The new $100 bill is debuting on Tuesday, Oct. 8, 2013, and besides its 3-D security design, the new $100 bill has five more features that are noteworthy. “The Federal Reserve will begin circulating a new $100 bill on Tuesday with some modern and colorful anti-counterfeiting features, after overcoming problems that postponed its debut for more than two and a half years,” reported The New York Times on Oct. 6, 2013.
The new $100 bill is designed to deter international counterfeiting:
Behind the $1 bill, the $100 bill is the second most common bill in circulation. Internationally, the $100 bill is the most desired American bill. “The Federal Reserve estimates that one-half to two-thirds of $100 notes in circulation are abroad at any given time, making them one of the nation’s largest exports.”
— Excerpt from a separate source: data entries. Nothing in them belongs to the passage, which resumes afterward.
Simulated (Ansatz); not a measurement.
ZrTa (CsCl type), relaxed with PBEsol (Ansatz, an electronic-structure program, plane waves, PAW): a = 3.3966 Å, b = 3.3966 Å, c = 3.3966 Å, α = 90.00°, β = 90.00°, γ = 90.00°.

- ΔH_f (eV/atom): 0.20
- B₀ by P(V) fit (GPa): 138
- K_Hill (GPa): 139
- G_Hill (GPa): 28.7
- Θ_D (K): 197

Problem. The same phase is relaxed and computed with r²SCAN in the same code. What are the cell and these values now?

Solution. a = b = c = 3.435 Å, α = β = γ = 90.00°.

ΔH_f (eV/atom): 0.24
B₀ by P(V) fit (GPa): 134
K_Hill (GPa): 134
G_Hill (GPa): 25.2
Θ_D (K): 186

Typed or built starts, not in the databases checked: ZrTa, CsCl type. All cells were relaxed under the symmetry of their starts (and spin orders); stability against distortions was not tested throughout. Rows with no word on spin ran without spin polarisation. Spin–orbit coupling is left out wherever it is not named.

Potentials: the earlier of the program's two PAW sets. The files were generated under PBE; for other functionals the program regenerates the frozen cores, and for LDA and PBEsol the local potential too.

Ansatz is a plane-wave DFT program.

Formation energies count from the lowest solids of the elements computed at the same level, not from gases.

Because of its international popularity, the $100 bill is also the most commonly counterfeited note outside the United States.
The new $100 bill includes a 3-D design:
The new $100 bill 3-D design consists of a three-dimensional blue strip with images that appear to move when the note is tilted. This three-dimensional security ribbon will make counterfeiting of the new $100 bill much more difficult.
The new $100 bill includes a holographic color-changing image as a second security feature:
The new $100 bill includes an image of a copper inkwell containing a holographic bell whose color changes from copper to green when the new $100 bill is tilted. “It only takes a few seconds for people — if they know what they’re looking for — to know what they’re looking at is genuine,” said Michael J. Lambert, associate director of the Federal Reserve.
Benjamin Franklin is no longer surrounded by a dark oval:
The new $100 bill has kept the image of Benjamin Franklin, but unlike the old $100 bills, Benjamin Franklin’s image is no longer surrounded by a dark oval. Instead, Benjamin Franklin’s picture appears right next to the three-dimensional security blue strip. If anyone, Benjamin Franklin would have certainly liked being so close to the newest technology.
The new $100 bill has its own website and videos:
“The Federal Reserve Board on Wednesday announced that the redesigned $100 note will begin circulating on October 8, 2013. This note, which incorporates new security features such as a blue, 3-D security ribbon, will be easier for the public to authenticate but more difficult for counterfeiters to replicate.
The new design for the $100 note was unveiled in 2010, but its introduction was postponed following an unexpected production delay. To ensure a smooth transition to the redesigned note when it begins circulating in October, the U.S. Currency Education Program is reaching out to businesses and consumers around the world to raise awareness about the new design and inform them about how to use its security features. “
The new $100 bill has its own training and educational materials:
Free training and education materials for the new $100 bill have been made available and can be downloaded in 23 languages. Among the available downloadable materials are a $100 Brochure and Poster, a Multinote Poster, a Multinote Booklet, a U.S. Currency Milestone Factsheet, a $100 Education Resource Kit, and a $100 Note Training Presentation.
The U.S. Currency Milestone Factsheet explores the milestones of U.S. currency production since 1996 and despite the new $100 bill’s prolonged challenges, it appears that for now it is indeed a remarkable milestone.